Dear Candidate
Dear Political Candidate,
My name is Darlene. We have not met. I’ve been told that you are not ProLife. You are listed as a Republican on the Republican ballot here in NH.
ProLife is a modern term that usually means anti-abortion to most people. It means a great deal more than that to me.
I would venture to say that you are ProLife when it comes to your friends and family members. It is very unlikely that you would be willing for someone to “make a choice” to pull your nephew’s arms and legs off and crush his skull or to have digoxin injected into your co-workers heart, causing a heart attack so that she would die within a few hours from the excruciating pain and oxygen deprivation. These are two common abortion procedures.
I’m pretty sure you are a person that would not want a two-year old to be placed into a vat of poison that would burn her skin and mucous membranes causing a slow, painful death that would take anywhere from an hour to 3 days. This is another abortion procedure.
So, what age would it be appropriate to take such actions? Or is it that you don’t personally have a connection to the people to whom these atrocities are being committed?
Should only those who are perfect and beautiful, productive and smart be provided protection under the law? Who determines this criteria?
Wouldn’t that exclude a huge swath of people? What about your grandmother or your great aunt? When they are no longer providing a service to humanity, should they no longer be protected from imposed death? What if they were ill or disabled?
As a candidate for public office, you are agreeing to take on enormous responsibilities. If elected, you will have great influence. You will have the ability to enact laws that either protect innocent life or protect those who would murder the most vulnerable of our society.
If only the person contracted to kill another can see the person being killed, does that make it ok? Only the abortion facility staff ever see their victims. So, is that what makes it ok to kill the most vulnerable of our society?
Maybe it is ok to kill older people or the disabled, if we use their remains to power electric plants. Or in some other way, make a person deemed useless useful by taking their body parts after we kill them and using the for research or mulch.

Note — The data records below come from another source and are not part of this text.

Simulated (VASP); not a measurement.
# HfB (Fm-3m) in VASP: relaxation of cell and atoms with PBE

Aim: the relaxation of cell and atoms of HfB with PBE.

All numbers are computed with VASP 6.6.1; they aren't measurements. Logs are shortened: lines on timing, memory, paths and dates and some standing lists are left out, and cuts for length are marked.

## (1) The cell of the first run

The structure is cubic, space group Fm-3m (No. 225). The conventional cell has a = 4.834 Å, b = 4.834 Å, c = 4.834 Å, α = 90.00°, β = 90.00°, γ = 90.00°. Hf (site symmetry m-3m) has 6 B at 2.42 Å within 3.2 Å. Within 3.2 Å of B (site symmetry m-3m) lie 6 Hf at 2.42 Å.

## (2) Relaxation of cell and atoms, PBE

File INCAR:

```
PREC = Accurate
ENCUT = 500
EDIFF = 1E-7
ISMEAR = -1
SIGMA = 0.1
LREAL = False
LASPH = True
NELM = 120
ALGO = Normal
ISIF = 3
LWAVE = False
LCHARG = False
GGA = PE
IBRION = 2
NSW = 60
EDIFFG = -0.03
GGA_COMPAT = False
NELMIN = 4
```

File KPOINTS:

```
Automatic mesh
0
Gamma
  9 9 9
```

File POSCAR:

If you believe that people should be protected from imposed death, then you are ProLife. I hope you will think about the scenarios depicted herein. This happens every day.
I would be very happy to meet with you or talk at any time about how you might be able to protect people from murder, so that we do not see a future like that of Nazi Germany.
You have a chance to be a tower of hope in a time of great importance. Will you be lifted up above the base to protect people?
What would you say in response to this letter?